NOTES: The New York Pops does Blockbuster film scores
Since the 1930s, film scores have become a prodigious source of popular orchestral music in America. Tonight at Carnegie Hall, the New York Pops closed out its 35th season with a concert featuring a selection of blockbuster film scores curated by music director and conductor Steven Reinke.
After opening with Richard Whiting’s iconic “Hooray for Hollywood” (best known as the theme for the Academy Awards) from the 1937 Busby Berkeley film “Hollywood Hotel”, act one of the program featured a selection of classic cuts from Max Steiner’s haunting melody of “Tara’s Theme” from “Gone with the Wind” (1939) to Bernard Hermann’s (literally) haunting and hair-raising, strings-only score from “Psycho” (1960), and Maurice Jarre’s lush, percussive theme from “Lawrence of Arabia” (1962). Offerings from Erich Wolfgang Korngold, Michel Legrand, Francis Lai, Ennio Morricone, and Henry Mancini rounded out the first half.

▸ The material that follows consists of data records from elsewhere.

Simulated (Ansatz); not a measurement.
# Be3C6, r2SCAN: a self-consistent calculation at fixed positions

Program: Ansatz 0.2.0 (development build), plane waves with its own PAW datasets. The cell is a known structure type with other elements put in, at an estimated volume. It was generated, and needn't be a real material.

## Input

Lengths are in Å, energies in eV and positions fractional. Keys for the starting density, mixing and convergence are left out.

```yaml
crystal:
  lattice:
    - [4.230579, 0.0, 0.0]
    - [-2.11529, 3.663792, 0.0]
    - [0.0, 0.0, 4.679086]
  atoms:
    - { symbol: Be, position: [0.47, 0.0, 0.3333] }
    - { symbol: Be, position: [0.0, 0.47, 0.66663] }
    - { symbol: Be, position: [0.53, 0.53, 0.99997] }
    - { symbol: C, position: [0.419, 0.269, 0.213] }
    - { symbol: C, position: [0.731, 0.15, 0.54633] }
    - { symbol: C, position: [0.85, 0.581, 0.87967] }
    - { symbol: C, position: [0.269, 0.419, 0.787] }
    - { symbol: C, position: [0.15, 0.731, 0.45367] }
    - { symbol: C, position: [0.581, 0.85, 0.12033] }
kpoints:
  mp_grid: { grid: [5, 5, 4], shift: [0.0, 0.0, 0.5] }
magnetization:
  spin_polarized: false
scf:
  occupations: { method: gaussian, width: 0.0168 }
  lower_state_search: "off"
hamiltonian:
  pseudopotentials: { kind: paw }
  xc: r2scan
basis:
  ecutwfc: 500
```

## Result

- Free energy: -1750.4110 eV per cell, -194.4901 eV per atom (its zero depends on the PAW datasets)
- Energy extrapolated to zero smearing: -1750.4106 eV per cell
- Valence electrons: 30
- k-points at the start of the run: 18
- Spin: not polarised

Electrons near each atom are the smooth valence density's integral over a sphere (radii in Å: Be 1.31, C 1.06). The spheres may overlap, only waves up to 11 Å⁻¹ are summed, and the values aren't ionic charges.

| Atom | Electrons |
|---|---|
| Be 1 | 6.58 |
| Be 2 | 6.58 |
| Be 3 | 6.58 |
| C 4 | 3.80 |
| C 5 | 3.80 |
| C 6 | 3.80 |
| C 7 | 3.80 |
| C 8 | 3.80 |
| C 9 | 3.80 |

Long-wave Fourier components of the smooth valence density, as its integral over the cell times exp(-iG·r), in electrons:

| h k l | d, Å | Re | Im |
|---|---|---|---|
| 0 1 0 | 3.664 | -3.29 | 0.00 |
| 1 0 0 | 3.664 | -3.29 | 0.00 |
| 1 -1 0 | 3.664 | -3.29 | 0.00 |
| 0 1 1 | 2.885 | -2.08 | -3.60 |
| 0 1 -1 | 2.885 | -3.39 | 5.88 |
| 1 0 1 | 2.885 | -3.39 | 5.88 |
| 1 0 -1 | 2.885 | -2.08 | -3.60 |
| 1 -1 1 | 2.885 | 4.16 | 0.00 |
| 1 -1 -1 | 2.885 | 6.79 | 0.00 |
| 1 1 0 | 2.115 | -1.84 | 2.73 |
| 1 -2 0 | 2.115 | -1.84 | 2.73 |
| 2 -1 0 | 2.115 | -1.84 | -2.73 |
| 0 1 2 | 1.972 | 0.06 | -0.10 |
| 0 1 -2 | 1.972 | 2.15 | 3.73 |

Moving on from classics of the past, act two featured selections from some the greatest composers working in film today: Danny Elfman, the late-James Horner, Alan Menken, Hans Zimmer, Howard Shore, Patrick Doyle, and Alan Silvestri. Divorced from their visual context, the epic scores of act two were given a rare chance to shine and be heard on their own terms. For this portion, Mr. Reinke elected to focus on films featuring heroes, and a suite from “Gladiator” (2000) and the theme from “The Avengers” (2012) proved to be highlights of the evening.
Noticeably absent from the program were any compositions from John Williams, the undisputed master of crafting iconic film scores popular in the pops repertoire. At the evening’s close, Mr. Reinke stated that choice was intentional, so as to give other composers the spotlight for a night. But, ever the popular orchestra, an encore performance of the theme from “Superman” (1978) by Mr. Williams ended the concert.